Earth is 4.54 billion years old and life is thought to be 3.5 billion years old. We know this from a variety of sources, such as radioactive decay, geological layering, and measuring the age of the oldest known rocks.

Young Earth Creationists try to ignore the basic fundamentals of nearly every branch of science to preserve their fundamentalist views, the unnecessary preservation of a literal interpretation of the Biblical creation story, something many Christian denominations do not uphold.

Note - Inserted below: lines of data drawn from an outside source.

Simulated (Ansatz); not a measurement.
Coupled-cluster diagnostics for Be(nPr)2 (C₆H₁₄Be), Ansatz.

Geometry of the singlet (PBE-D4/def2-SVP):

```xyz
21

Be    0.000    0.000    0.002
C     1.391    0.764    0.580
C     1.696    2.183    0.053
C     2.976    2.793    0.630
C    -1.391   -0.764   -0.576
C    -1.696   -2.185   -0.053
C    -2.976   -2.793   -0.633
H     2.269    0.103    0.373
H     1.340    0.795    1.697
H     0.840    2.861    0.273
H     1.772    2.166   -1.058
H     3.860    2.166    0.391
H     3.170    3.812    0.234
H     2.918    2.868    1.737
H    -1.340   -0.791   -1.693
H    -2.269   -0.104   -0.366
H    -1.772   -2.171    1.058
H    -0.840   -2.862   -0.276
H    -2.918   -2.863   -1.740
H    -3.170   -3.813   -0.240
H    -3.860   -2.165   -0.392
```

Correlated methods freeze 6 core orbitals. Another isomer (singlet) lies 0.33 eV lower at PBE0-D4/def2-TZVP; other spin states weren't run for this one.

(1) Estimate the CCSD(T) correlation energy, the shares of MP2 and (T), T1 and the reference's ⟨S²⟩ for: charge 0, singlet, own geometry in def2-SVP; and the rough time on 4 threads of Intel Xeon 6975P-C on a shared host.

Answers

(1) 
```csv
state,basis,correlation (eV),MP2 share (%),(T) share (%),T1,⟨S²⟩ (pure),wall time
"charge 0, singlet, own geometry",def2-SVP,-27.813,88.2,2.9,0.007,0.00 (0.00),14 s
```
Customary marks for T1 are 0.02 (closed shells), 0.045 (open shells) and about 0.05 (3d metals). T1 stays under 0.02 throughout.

The COG claims that it does not prescribe to Young Earth Creationism, yet there have been many instances of these elements appearing in COG literature, lectures, sermons, and seminars over the past 20 years. Regardless of the official stances of COG cults, it is clear that these fundamentalists are abundant in these sects.

 

 

God of the Gaps

When it comes to scientific understanding, which each new breakthrough, the necessity for a divine influence directing the forces of the universe becomes less and less. Fundamentalists like to attack the things we understand poorly as evidence of God’s direct hand and the affirmation of their rigid Bible-based beliefs. In reality, absence of evidence is not evidence of absence, and with that attitude, we would never advance as a civilization.

 

While science does not preclude or oppose the existence of God, it does not require it, and it certainly puts the lie to pseudoscientific claims that abound in the world religious fundamentalism.

A relationship with God is important in the lives of countless people, and its value for the religious cannot be denied. This personal relationship, however, need not be enforced upon each aspect of reality, nor upon the beliefs of other people. There is certainly room for God and religion in this vast universe, and within our societies and cultures.

It is important, however, to recognize that science is confined to physical observations. Theology and philosophy discuss the existence of the supernatural world beyond the physical. Both can be discussed in tandem, yet they remain separate disciplines, and it is unfair to attack one with the other.